Q: You seem familiar with the catalog of Wodehouse’s novels. Are there any other authors from past centuries that you would recommend? If so, what can they teach writers of today?
JJG: I’m a sucker for a prose stylist. I like any author who you can identify from a single sentence. The early 20th century was full of these. One was Damon Runyon, who wrote in a distinctive vernacular style now known as Runyonese. Between Runyon and Wodehouse you have an extensive lexicon of early 20th century slang. Wodehouse covered the argot of the upper classes of England, while Runyon evoked the hustlers, gangsters and wise guys of New York during the Prohibition era.
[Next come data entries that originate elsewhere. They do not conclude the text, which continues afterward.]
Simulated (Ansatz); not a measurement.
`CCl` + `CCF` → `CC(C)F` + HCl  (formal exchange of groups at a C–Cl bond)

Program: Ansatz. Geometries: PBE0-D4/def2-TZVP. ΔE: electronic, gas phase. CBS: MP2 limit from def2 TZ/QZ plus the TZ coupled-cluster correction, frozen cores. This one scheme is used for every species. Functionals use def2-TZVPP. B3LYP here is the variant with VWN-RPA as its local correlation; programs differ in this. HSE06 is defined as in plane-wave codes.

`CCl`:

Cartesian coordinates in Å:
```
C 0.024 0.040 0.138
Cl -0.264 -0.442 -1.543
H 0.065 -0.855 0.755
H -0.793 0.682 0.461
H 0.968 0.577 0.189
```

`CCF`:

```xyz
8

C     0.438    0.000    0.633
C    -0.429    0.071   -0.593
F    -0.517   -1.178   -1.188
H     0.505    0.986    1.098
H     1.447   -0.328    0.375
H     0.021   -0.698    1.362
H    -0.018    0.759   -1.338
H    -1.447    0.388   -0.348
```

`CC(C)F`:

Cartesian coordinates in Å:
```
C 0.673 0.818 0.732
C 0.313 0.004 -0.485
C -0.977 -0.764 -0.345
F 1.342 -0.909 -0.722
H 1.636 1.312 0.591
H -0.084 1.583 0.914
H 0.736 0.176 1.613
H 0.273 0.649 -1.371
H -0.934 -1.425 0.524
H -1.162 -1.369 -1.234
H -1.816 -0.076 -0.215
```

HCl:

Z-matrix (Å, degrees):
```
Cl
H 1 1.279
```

Another one I love is Raymond Chandler. Chandler shared with Wodehouse a love of the colourful simile. I found an article once which presented the reader with a selection of quotes and invited the reader to guess which were written by Wodehouse and which by Chandler. It’s not easy! On the face of it, that’s quite surprising, because one wrote whimsical, quintessentially English comedies of manners, the other wrote hard-boiled detective novels set in LA. But there are many similarities between their writing styles, and there’s a good reason for this! When Chandler was a boy living in Plattsmouth, Nebraska, his alcoholic father absented himself and his mother took him off to London to live with his grandparents so that he might get a better education. Chandler attended Dulwich College, where he was four years below P. G. Wodehouse! Both were taught English by Arthur Herman Gilkes, the then-legendary headmaster of Dulwich College. Gilkes was known for his love of language and it is likely that both authors gained their love of colourful similes from Gilkes.
The comic book writer and artist, George Herriman, is another writer I admire for his playful use of language. Herriman created the long-running newspaper comic Krazy Kat. Herriman was a lover of alliteration. One cartoon from 1935 begins thusly:
“In the diamond dazzle of white meza’s beaute blanche, a weeping willow droops adrip with tears–keeping at flood a lachrymal lagoon–upon whose aqueous bounty a water-melon has thriven into a magnitudinous maturity.”
That’s just one example chosen at random–Herriman wrote and drew Krazy Kat from 1913 until his death in 1944–31 years! Krazy theirself is considered an early example of a non-binary or gender-fluid character in fiction–their gender is kept deliberately ambiguous. Their speech is peppered with malapropisms, metaplasmus and nonsensical phrases, it has a dreamlike quality to it.
I cannot talk about prose stylists without mentioning Clark Ashton Smith, the least-known of the Weird Tales holy trinity. There is no other author who, since I reached adulthood, has had me running to the dictionary more often. If Lovecraft’s and Howard’s prose was purple, Smith’s was purpureal. (It is simply a grander, and more archaic word for purple, and of course I learned it from Smith!)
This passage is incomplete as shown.